When Bangladesh played out a fantasy

There was that time, in the sun, at the G, during a World Cup knockout game, where they looked beautiful. And then it all went bad

Thirty-three overs and two balls. Bangladesh were in the game for precisely that long. How long they could, or would, have been in the game after that is unimportant, that is the moment their World Cup ended.
Before that, it was wonderful. It was a land of lollipops and hope. The line and length was more from a fiction on Bangladesh cricket than the real one. The sight of Mushfiqur Rahim, their wicketkeeper, so far back and still taking it above his head was almost surreal. They were at the MCG, a ground their players have dreamed of more than they have played at, which in their almost 30-year ODI history is now twice. And this was a knockout game in a World Cup. Their first.
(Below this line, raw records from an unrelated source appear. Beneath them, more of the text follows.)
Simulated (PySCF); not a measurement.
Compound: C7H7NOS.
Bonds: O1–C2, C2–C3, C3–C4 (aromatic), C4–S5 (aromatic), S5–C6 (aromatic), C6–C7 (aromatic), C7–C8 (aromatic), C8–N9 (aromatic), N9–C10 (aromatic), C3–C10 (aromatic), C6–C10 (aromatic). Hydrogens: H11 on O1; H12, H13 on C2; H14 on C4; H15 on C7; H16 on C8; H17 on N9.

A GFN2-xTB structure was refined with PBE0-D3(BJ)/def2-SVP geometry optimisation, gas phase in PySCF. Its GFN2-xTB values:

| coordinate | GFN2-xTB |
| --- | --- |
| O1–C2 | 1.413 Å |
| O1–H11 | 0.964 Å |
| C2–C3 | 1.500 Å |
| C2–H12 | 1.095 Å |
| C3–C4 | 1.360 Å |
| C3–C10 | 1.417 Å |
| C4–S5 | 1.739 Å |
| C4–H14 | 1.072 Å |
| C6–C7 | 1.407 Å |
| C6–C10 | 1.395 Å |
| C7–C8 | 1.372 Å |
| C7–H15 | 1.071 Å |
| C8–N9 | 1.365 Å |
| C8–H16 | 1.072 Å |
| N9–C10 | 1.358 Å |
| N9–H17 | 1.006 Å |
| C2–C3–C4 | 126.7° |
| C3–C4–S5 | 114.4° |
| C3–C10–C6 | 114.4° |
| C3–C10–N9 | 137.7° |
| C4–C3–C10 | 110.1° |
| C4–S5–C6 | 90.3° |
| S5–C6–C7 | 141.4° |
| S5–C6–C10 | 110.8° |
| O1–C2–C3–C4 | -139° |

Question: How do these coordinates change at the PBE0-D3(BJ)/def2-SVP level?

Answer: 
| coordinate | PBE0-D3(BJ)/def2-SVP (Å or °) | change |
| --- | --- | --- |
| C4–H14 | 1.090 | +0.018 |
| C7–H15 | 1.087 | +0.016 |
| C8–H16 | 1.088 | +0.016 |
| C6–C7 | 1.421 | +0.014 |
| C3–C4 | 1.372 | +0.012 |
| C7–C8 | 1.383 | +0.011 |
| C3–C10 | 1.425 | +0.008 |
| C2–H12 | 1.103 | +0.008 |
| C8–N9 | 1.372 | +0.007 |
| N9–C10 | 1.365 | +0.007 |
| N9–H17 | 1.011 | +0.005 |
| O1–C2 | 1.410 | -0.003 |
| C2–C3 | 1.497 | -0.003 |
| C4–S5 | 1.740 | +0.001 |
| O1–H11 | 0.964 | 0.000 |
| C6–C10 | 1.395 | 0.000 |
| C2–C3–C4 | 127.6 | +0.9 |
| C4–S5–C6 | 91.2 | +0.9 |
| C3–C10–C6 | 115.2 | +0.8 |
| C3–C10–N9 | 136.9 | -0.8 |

They were playing for each other in a World Cup knockout match at the MCG against India. They were keeping each other in check in a World Cup knockout at the MCG against India. They were together as a team in a World Cup knockout match at the MCG against India. They had a chance in a World Cup knockout match at the MCG against India.
There were poor moments. Mashrafe Mortaza's first ball was so slow and tame that a pack of elderly mall walkers passed it before Rohit Sharma guided it to the rope. Nasir Hossain dropped, or seemingly missed a return catch from Rohit. Shakib Al Hasan got upset at another misfield. There were some sloppy overthrows.
However, they were outnumbered by the seemingly endless well-placed seam and spin deliveries. Mashrafe kept the field up and the fielders kept the pressure up. Taskin Ahmed's carry. Rubel Hossain's pace and carry. They took three wickets. One through good flight from Shakib and quick hands from Mushfiqur. Rahane was kept quiet until he behaved in an odd way.
Virat Kohli's dismissal was perhaps the moment that Bangladesh cricket would like to mount on their office wall. Rubel went quick and short. Then peppered Kohli four times short of a length outside offstump. Finally, a wide one. Kohli had spent a summer smashing these balls through cover regions all over this land, but Rubel took his edge. He started with aggression, went with patience and then finished with bait.
In 33.1 overs, though one of the best batting line-ups in the world had seven men waiting, Bangladesh had the scoring rate at less than 4.5 an over. It's not pour-champagne-on-yourself-while-dancing-at-Southbeach time, but it's a good place to be.
Mashrafe kept six men in the circle. Mashrafe bowled a very good ball. Umpire Ian Gould didn't think it was good enough. It was straight, and it was probably hitting. But it was near leg stump. Suresh Raina didn't hit it; he was not even in the same postcode as the ball. The only question was whether it pitched in line. It looked like it did.
DRS suggested it wasn't.
The next ball Mashrafe beat Raina again, this time outside off stump. It looked like his quickest ball of the match. Raina had now faced 19 balls for 10 runs.
The next over he faced against Mashrafe was the first of the batting powerplay. Raina backed away, took a length ball from the stumps and Raina'd it over cover. The rest of the match was much like that shot.
There was a no ball that wasn't that could have stopped Rohit's carnage. There was the complete loss of line and length. There was the complete loss of hitting the pitch at times. Bangladesh turned on each other, they went from chest bumps to angry exchanges. There was an edge from Tamim that he wanted to bounce before Dhoni, but it didn't. There was the comedy run out of Imrul Kayes. Dhoni even dived to take a catch. And then there was a catch down on the padded boundary triangle. That maybe moved, it probably didn't. It maybe mattered, it probably didn't.
Five overs after DRS went against them, it rained on Bangladesh. It cleared up soon after for India. For Bangladesh, the clouds seemed to follow them for the rest of the game.
There was that time, in the sun, at the G, during a World Cup knockout game, where they looked beautiful. Thirty three overs and two balls is fleeting, but at least it is something.